As fate would have it, Valentine’s Day weekend — a day on which Karl Marx once called for the jilted people of the world to unite — turned out to be not so cruel to a selected group of recently lovelorn bridesmaids as lengthy dry spells mercifully and emotionally came to an end.

The mercurial John Daly ended a nine-year drought on the PGA Tour by pulling out a victory in a playoff at the Buick Invitational. A one-man sideshow whose life may as well be made into a “Behind the Music” right now seemed as likely to be a factor on the tour as Trumbull is annually in intramurals. Somehow, after alcoholism, public divorces, federal investigations and on-course antics that made Happy Gilmore look like Miss Manners, Daly got his life and his game back on track in time to rekindle his romance with his one-time flame.

The Yale women’s basketball team finally got into the win column in Ivy League play Valentine’s Day with a hard-fought win over two-time defending league champion Harvard. Inexplicably, this year’s Crimson, which returns almost all of its important players — including back-to-back Ivy Player of the Year Hana Peljto — from a team that went 14-0 last year has fallen off the map more rapidly than the Backstreet Boys; instead, the Cantabs have been relegated to playing spoiler down the stretch while Penn cruises to the league title. Nevertheless, the first victory is always the hardest to come by, so the Bulldogs should have some success to look forward to down the line.

The New York Yankees ended a shocking two-month All-Star acquisition drought, while Ben Affleck responded by making his most irrational public comments since declaring “Gigli” his piece de resistance. I’ve got very little to say on this topic. I’ll wait until October.

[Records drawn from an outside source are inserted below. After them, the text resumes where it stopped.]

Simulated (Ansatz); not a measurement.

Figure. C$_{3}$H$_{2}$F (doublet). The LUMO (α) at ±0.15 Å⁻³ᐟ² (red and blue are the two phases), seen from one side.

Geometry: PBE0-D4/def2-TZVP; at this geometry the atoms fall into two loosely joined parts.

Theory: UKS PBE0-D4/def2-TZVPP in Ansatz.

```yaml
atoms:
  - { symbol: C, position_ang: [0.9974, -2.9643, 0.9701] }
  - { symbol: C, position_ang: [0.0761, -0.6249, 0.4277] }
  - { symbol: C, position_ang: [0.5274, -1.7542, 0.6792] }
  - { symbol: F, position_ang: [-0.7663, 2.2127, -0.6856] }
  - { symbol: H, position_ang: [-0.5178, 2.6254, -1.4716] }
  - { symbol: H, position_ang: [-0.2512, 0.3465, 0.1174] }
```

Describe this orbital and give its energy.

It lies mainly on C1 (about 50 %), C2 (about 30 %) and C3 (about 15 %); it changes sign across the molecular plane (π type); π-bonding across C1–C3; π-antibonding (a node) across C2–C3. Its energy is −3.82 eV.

Dale Earnhardt Jr. overcame a lifelong drought at Daytona (yes, this is a stretch — like it) by winning NASCAR’s main event on the same track that took his father’s life on the last lap three years ago. Earnhardt Sr. actually did have a legendary drought in the Daytona 500 that mirrored the epic quests of John Elway to get his Super Bowl ring and Ray Bourque to hoist the Stanley Cup trophy. The Intimidator broke through on his 20th attempt in 1998 (in NASCAR’s most indelible moment, members from opposing pit crews lined up to congratulate the hard-fought victor as he drove to Victory Lane), while Dale Jr. broke through in only his fifth attempt.

Dale Jr. has now assumed the mantle as the sport’s most marketable star as well as its most popular — a young gun who can beat Jeff Gordon on the track and who has infinitely more cachet with the sport’s rabid fan base. Just no more asinine commercials that involve you driving your race car in moronic locations, Dale. Please? I’m only looking out for you here.

After two months of what must have been personal anguish, Alex Rodriguez finally found himself back where he deservedly belongs — knocking other deserving sporting events off the back pages in his valiant and admirable quest to fulfill every boy’s dream of winning a championship three years after he took the money and ran to Texas. Again, I’m waiting for October.

Saturday, the women’s squash team ended a rare drought of over 10 years without a regular season national championship and upwards of 20 without an Ivy title by blasting Harvard 7-2. On the other side of the coin, the men’s team was unable to snap its 14-year string of missing out on Ivy crowns by falling 7-2 to the underdog Cantabrigians. (Yes, I’m from Boston and I just figured out that ‘Cantabs’ is actually a short for a citizens of Cambridge. Did you know this? For a while there I felt like I was taking crazy pills or something.)

Watching the squash matches, I had a bona fide Ivy League moment. You know, one of those times when you think back to when you were 10 and you had a perception of what going to Harvard or Yale would be like and you thought about tweed jackets, sweater vests and perfectly pressed khakis. And squash. It fits right in there. Anyways, seeing the sea of blue and crimson competing in a sport at which both are genuinely renowned and respected (um, how did Trinity College invade the sport’s logical Holy H-Y-P Trinity?) for league and national championships made me have one of those moments. You know what I’m talking about. When people come hung over from a cappella jams and then pregame for squash matches, you don’t go to a state school. It seems normal here, but it’s just not.

Valentine’s Day — a time for romance, both sustained and rekindled. While thousands poured their hearts into YaleStation’s new dating service survey, others found love in the most familiar of places. And although they had been to the well many times before and had come up dry, the success of the maligned this weekend proved that love deferred is not love denied.